Map from SEDAC’s Food Insecurity Hotspots (2009 to 2019) dataset showing the 10-year global average food insecurity phase classification for Africa. Darker colors indicate higher 10-year average phases of food insecurity. Click on image for larger view. Data Source: Center for International Earth Science Information Network (CIESIN) Columbia University. 2020. Food Insecurity Hotspots Data Set. Palisades, NY: NASA SEDAC. https://doi.org/10.7927/cx02-2587. Map Credit: CIESIN Columbia University, June 2020.

Food insecurity is defined by the Food and Agriculture Organization (FAO) of the United Nations as a lack of regular access to enough safe and nutritious food for normal growth and development and an active and healthy life. The Food Insecurity Hotspots Data Set (2009 to 2019) (doi:10.7927/cx02-2587) provides gridded data based on subnational food security analysis provided by FEWS NET in five regions: Central America and the Caribbean, Central Asia, East Africa, Southern Africa, and West Africa.

FEWS NET was created in 1985 by the United States Agency for International Development (USAID), and is a leading provider of early warning and analysis on acute food insecurity around the world. NASA was part of the FEWS NET implementing team, and FEWS NET products can be accessed through NASA’s Land Information System (LIS).

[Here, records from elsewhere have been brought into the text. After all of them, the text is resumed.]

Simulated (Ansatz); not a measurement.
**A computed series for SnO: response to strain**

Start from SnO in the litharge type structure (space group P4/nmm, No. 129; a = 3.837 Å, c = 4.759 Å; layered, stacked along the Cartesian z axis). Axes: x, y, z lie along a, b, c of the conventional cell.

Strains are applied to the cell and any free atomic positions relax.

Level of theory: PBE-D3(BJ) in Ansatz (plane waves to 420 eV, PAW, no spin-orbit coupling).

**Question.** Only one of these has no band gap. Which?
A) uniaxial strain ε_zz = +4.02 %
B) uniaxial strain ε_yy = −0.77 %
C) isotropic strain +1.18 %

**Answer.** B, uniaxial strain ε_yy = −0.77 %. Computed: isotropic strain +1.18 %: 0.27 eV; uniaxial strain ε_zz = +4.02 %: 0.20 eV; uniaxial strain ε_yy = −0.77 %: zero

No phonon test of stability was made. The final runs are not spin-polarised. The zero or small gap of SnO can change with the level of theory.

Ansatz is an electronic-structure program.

In the SEDAC dataset, 10-year averaged phases of food insecurity are indicated by color, ranging in severity from Minimal and Stressed at the low end to Crisis, Emergency, and Famine at the high end. These phases are based on the Integrated Food Security Phase Classification (IPC), which is a global system for classifying the severity and magnitude of food insecurity and malnutrition, and for identifying its key drivers.

SEDAC is the NASA Earth Observing System Data and Information System (EOSDIS) Distributed Active Archive Center (DAAC) responsible for archiving and distributing socioeconomic data in the EOSDIS collection, and is hosted at Columbia University’s Center for International Earth Science Information Network (CIESIN). SEDAC synthesizes Earth science and socioeconomic data and information in ways useful to a wide range of decision makers and other applied users, and serves as an “Information Gateway” between the socioeconomic and Earth science data and information domains.